Students from Greenberg and Cassidy met elected representatives and told them about inequities they see.

Students visit the state capital
Darryl Murphy

This article was originally published in The Notebook. In August 2020, The Notebook became Chalkbeat Philadelphia.

Pennsylvania legislators in Harrisburg received a special visit on Tuesday morning from Philadelphia elementary students petitioning for fair school funding.

Seventy students from Greenberg and Cassidy Elementary Schools arrived in two charter buses around 9 a.m., armed with presentations for senators and representatives, hoping to persuade them to fix the state’s wide funding disparities among districts.

The trip was organized through Young Heroes, the National Liberty Museum’s outreach program, which teaches students about leadership, civic engagement, and social justice.

The students were split up into eight groups, and each was assigned at least one legislator to whom they’d present their case. During the meeting, they took notes and asked questions about whether the legislator would vote for fair funding and whether he or she would have a public hearing about the racial disparities in education.

“If we don’t get enough money, we won’t be able to get the stuff we need to get an education,” said Lintzlee Innocent, a 4th-grade student from Cassidy Elementary.

Lintzlee and her 4th-grade classmates from Cassidy made up the bulk of the students, with a total of 48. For them, the issue of fair funding hits close to home, because a facilities assessment found that their building was in the worst condition in the District.

According to the District’s report, repairing the 93-year-old building would cost $25 million, but for $5 million more, it could be replaced. Students and faculty complain of filthy bathrooms with leaky pipes and overflowing toilets, oversized classrooms holding more than 50 students, and a classroom converted into a cafeteria. They have an asphalt lot for a playground.

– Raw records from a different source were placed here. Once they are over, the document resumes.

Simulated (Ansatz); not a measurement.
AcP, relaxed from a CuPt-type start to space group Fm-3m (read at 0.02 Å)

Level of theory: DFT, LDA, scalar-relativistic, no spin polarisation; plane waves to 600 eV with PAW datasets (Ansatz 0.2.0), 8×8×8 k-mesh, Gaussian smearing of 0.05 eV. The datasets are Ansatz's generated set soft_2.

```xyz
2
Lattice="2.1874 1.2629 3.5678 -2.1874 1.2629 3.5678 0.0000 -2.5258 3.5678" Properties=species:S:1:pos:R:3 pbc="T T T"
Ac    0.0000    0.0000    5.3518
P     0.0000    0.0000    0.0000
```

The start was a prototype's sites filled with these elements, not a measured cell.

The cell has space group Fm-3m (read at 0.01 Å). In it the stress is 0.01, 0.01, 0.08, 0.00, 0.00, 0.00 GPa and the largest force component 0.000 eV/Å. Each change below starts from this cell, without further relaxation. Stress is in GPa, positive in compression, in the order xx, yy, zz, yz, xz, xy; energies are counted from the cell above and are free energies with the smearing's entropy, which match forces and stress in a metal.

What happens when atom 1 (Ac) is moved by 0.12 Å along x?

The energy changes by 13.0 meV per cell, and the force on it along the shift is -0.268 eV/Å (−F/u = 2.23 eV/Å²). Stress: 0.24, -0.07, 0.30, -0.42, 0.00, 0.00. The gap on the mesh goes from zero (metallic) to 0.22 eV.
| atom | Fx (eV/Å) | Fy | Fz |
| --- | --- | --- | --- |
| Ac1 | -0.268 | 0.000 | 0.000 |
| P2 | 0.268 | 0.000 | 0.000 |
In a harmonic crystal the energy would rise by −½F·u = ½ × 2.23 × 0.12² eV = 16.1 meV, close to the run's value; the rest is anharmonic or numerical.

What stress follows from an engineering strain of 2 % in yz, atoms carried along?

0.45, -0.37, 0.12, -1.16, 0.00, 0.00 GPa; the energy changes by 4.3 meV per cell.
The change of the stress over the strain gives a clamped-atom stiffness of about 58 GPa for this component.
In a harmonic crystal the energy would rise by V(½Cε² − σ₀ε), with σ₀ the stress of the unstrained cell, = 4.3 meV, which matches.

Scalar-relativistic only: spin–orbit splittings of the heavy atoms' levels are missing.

In a published letter to State Sen. Vincent Hughes (D-Phila.), Chelsea Mungo, a Cassidy 4th grader, wrote that the school feels like “a prison or a junkyard,” and “it is always dirty everywhere.”

“Students see the conditions that they’re coming to school in,” said Tara Tyler, school counselor at Cassidy. “There are issues in the building. The students are very aware of that, because these are their learning conditions.”

One of the teams, Team One, consisting of four Cassidy students, met with State Rep. Rosemary Brown, a Republican representing Monroe and Pike Counties, and Sen. John H. Eichelberger, a Republican from Blair, Fulton, and parts of Hunterdon, Cumberland, and Franklin Counties. They were also scheduled to meet with Democrat James R. Brewster, who represents parts of Allegheny and Westmoreland Counties, but he canceled.

Brown was scheduled for the first meeting for the day. Like Philadelphia, her district suffers from severe underfunding. According to an analysis by David Mosenkis, an independent data analyst, Brown’s district is underfunded by $28 million.

“I feel we should have more money so we can be equal with the other kids, and I want all of the schools to be [equal],” said Samadje Lloyd, 10, while reading his statement to Brown.

“When we go into our bathrooms, our toilets are messed up, we don’t have hand sanitizer, no toilet paper,” Samadje said.

The students also showed Brown a graph from Mosenkis’ report, showing that most of the schools that are majority black are underfunded, while majority white schools are overfunded.

“It’s like people don’t care about us,” Samadje said.

Although her district’s funding deficit is less than 10 percent of Philadelphia’s, Brown recognized that students in her district are in the same boat and said that she was an ally in the fight for fair funding.

“I think it is important that legislators are constantly reminded of an issue that has been plaguing the state funding for education for a long time,” she said. “Although it wasn’t like that in the past, we have to do everything we can to correct it and to make it as fair as possible.”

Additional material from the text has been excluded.